Local politicians, including Kitchener Mayor Carl Zehr, are warning there’s a harsh reckoning coming as both police and fire budgets outstrip the rate of inflation and seriously impinge the financial flexibility of local municipalities.

That might be the usual rhetoric that comes with tough budget deliberations, but this time the argument seems to be sticking. With police costs representing one-third of the regional budget, and fire department costs about 25 per cent of the city budget, these services have a big impact on the bottom line.

Other departments at both the city and regional level have been cut in recent years, but police and fire services have been sacred cows and have avoided the bloodletting.

Regional politicians began expressing their frustration a couple of weeks ago when they noted the police budget has risen by an average of 6.5 per cent per year, compared to 4.4 per cent for other regional programs.

Zehr launched another salvo recently, when he said Kitchener’s fire services are unsustainable and, at $29.6 million, represent the city’s biggest cost. Over the last five years staffing costs have grown by 22 per cent, and the fire service has been asked to cut $480,000 out of this year’s budget.

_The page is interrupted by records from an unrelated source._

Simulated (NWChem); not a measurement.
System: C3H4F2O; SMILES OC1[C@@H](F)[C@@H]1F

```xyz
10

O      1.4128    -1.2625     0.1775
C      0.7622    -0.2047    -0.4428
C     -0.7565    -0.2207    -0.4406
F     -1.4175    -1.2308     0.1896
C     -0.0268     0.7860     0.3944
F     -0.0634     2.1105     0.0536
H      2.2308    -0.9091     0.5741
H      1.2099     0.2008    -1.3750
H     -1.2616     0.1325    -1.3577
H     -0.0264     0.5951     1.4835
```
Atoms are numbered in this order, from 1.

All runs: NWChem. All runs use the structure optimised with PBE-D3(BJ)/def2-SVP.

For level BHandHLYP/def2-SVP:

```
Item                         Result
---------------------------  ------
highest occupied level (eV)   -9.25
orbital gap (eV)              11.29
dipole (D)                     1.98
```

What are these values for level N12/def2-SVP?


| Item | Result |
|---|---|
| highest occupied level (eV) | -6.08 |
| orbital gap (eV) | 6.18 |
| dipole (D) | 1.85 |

What’s driving those costs? Wages makes up more than 90 per cent of both local police and fire budgets. A broken arbitration system has awarded police and firefighters wage increases above the rate of inflation, as well as controversial retention pay.

If wages can’t go down, the only way the city and region can reign in those costs is by cutting jobs.  Police have already suggested cutting at least eight officers in 2013 and firefighters are probably on the same path.

A reckoning is coming and it promises to be ugly.